But it that's the case, why not aim for the very lowest power consumption and the very highest speed? Why not encourage programmers to up their game and actually get to grips with what's actually going on in their CPUs? Why not encourage universities to train software engineering students in the dark arts of low level programming for optimum computer performance? C++, and especially C, forces you to confront that reality and it is unpleasant, hard and nasty. But to scale as well as is humanly possible, you have know exactly what it is you're asking a CPU+MMU to do.

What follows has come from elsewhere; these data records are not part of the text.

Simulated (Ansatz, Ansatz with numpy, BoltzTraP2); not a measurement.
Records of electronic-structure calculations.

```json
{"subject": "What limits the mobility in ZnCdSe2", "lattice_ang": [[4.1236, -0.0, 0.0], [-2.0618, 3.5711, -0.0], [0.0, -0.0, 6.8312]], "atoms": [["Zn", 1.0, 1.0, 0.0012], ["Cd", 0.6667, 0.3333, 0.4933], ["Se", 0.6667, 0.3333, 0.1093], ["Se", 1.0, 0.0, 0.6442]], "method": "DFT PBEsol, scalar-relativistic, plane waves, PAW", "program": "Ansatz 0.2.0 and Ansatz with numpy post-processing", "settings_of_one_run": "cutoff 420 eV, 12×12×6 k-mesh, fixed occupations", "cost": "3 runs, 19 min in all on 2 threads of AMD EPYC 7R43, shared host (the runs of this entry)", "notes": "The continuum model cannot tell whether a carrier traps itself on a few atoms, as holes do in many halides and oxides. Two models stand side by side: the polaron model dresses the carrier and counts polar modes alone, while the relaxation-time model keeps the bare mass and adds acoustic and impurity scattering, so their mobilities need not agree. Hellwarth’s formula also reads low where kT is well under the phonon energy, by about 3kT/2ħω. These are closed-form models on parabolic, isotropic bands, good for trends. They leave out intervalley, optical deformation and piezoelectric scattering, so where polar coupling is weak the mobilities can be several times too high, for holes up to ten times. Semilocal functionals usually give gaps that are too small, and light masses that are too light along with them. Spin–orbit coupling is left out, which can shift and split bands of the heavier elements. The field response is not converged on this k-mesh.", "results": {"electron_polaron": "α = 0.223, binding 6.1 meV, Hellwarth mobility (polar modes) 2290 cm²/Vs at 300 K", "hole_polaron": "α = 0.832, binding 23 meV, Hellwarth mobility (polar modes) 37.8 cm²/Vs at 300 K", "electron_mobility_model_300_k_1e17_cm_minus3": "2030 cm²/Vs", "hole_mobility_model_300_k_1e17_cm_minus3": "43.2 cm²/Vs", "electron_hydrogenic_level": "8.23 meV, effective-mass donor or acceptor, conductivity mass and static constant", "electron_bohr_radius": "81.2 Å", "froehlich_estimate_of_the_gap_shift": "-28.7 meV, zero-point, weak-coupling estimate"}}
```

From what I read the big successful web services like Google and Amazon are heavily reliant on C/C++. We do hear of Facebook, Twitter, etc. all running into scaling problems; Facebook decided to compile php (yeeuuurk!) and Twitter adopted SCALA (a half way house in my opinion). The sooner services like them adopt metrics like 'Tweets per Watt' (or whatever) the sooner they'll work out that a few well paid C++ programmers can save a very large amount off the electricity bill. Maybe they already have. For the largest outfits, 10% power saving represents $millions in bills every single year; that'd pay for quite a few C/C++ developers.
@ Destroy all monsters; Less of the little one, more of the old one
My whole point is that there's nothing really new to SCALA's concurrency models. Both the Actor and CSP concurrency models date back to the 1970's. Pretty much all that fundamentally needs to be said about them was written back then. Modern interpretations have updated them for today's world (programmers have got used to objects), but the fundamentals are still as was.
[As an aside I contend that a Communicating Sequential Process is as much an 'object' as any Java class. It is encapsulated in that it's data is (or at least should be) private. It has public interfaces, it's just that the interface is a messaging specification rather than callable methods. And so on].
No one in their right mind would choose to develop a programme as a set of concurrent processes or threads. It's hard, no matter what language assistance you get. The only reason to do so is if you need the performance.
CSP encouraged the development of the Transputer and Occam. They were both briefly fashionable late 80's to very early 90's when the semiconductor industry had hit a MHz dead end. A miracle really, their dev tools were diabolically bad even by the standards of the day. There was a lot of muttering about parallel processing being the way of the future, and more than a few programmer's brows were mightly furrowed.
The Intel did the 66MHz 486, and whooosh, multi GHz arrived in due course. Everyone could forget about parallel processing and stay sane with single threaded programmes. Hooray!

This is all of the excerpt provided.